Must Be Tough To Be James In Mercedes
It must be tough to be James in the Mercedes camp these days. First, they had James Vowles under the bus for a tyre strategy error. Then, Toto Wolff paraphrased James Allison while expressing his disgust at Kimi Raikkonen’s tagging of Lewis Hamilton
It is the wildest allegation to hit Formula 1 in recent times: that Kimi Raikkonen, the 2007 Formula 1 World Champion and Ferrari driver, deliberately drove into the reigning World Champion Lewis Hamilton’s car on the opening lap of the 2018 British Grand Prix. Raikkonen, who has otherwise been error-prone at almost every Grand Prix this season, managed to tag Hamilton in such precise fashion that while the British driver spun and re-joined at the back of the field with a damaged Mercedes car, the Ferrari driver escaped unscathed. At least this is how Toto Wolff and the Mercedes team saw the Raikkonen-Hamilton incident; labelling it as ‘deliberate or incompetent’ post-race.
Mercedes – Bad losers?
First things first, Mercedes’s post-race comments on Ferrari are an anti-climax after both teams and their drivers delivered a phenomenal Formula 1 Grand Prix. When was the last time we had both Ferrari and Mercedes drivers engaged in an intense battle for the win 15 laps to the end? It certainly was a rare sight for modern Formula 1 fans and for one competitor to ruin the fun by accusing their arch-rivals of unsportsmanlike behaviour seems like a case of being a ‘bad loser’.
But Mercedes’ disappointment is valid. In the last three races, each Ferrari driver has tagged and spun a Mercedes car on the opening lap at least once – Vettel-Bottas in France and Raikkonen-Hamilton in Great Britain. However, their reaction seems childish. Maybe Mercedes are also reeling under their own pressure of calling the wrong strategy innumerable times this season, the last instances being Austria and Great Britain. The team would have hoped to solidify their championship standings at Mercedes-favoured circuits such as Canada, Austria and Silverstone, but we know what the results have been.
Given that we are already 10 races into the 2018 Formula 1 Season, one would have expected Mercedes to sharpen their race strategy skills given how close Ferrari and Red Bull Racing are. In Silverstone, the team chose track position over fresh rubber – a decision that cost the team a race win. Although this decision could have been prompted at the lack of available softer tyres to the team, however, the moping after Hamilton’s second place finish did seem excessive.

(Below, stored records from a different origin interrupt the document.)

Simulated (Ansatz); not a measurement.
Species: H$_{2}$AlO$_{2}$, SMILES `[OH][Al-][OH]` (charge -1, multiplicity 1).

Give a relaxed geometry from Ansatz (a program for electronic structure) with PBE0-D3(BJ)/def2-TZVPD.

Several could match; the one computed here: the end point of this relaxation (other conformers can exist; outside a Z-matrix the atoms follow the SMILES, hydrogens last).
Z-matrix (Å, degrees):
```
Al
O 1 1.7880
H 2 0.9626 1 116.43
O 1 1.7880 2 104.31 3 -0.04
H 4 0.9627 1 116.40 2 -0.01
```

But Kimi Raikkonen, yes, the same 2007 Formula 1 World Champion, made a rookie error. On the opening lap, with a tank full of fuel and tyres not entirely in their operating range, he locked-up and out-braked himself while trying to attack Lewis Hamilton. Any driver worth his salt would have attempted the move – there was a clear gap, he had the run on Hamilton into the corner. Also, any driver could have made the error; just that Raikkonen has made more errors for someone of his caliber. But despite this, the Iceman has stood on the podium six times out of 10 races. Also, had he not made an error on his Q3 lap on Saturday, Raikkonen could have started from pole on Sunday.
Raikkonen – Fair penalty?Â
The FIA were right in awarding Raikkonen a 10-second time penalty, one that even the driver himself acknowledged was the correct ruling (yes, Raikkonen is a rare breed). This means that there’s no point debating ‘whether the penalty was justified’, but there’s merit in understanding if the 10-second penalty was a harsh one or not. The Vettel-Bottas incident from France saw Vettel earning a 5-second time penalty – one that everyone believed was a lenient ruling. In light of this, maybe the FIA Stewards decided to be harsher on Raikkonen at Silverstone. But again, we know that the FIA’s ways aren’t most consistent, but we should also agree that the Stewards’ job is probably the toughest in Formula 1.
Am I the only one who thinks it’s cowardly of Toto to quote James to explains Mercedes’ view of the RAI-HAM tag incident? Whatever happened about “protecting one’s team”; first Vowles & now Allison; it’s tough to be a James in Mercedes #F1 #BritishGP!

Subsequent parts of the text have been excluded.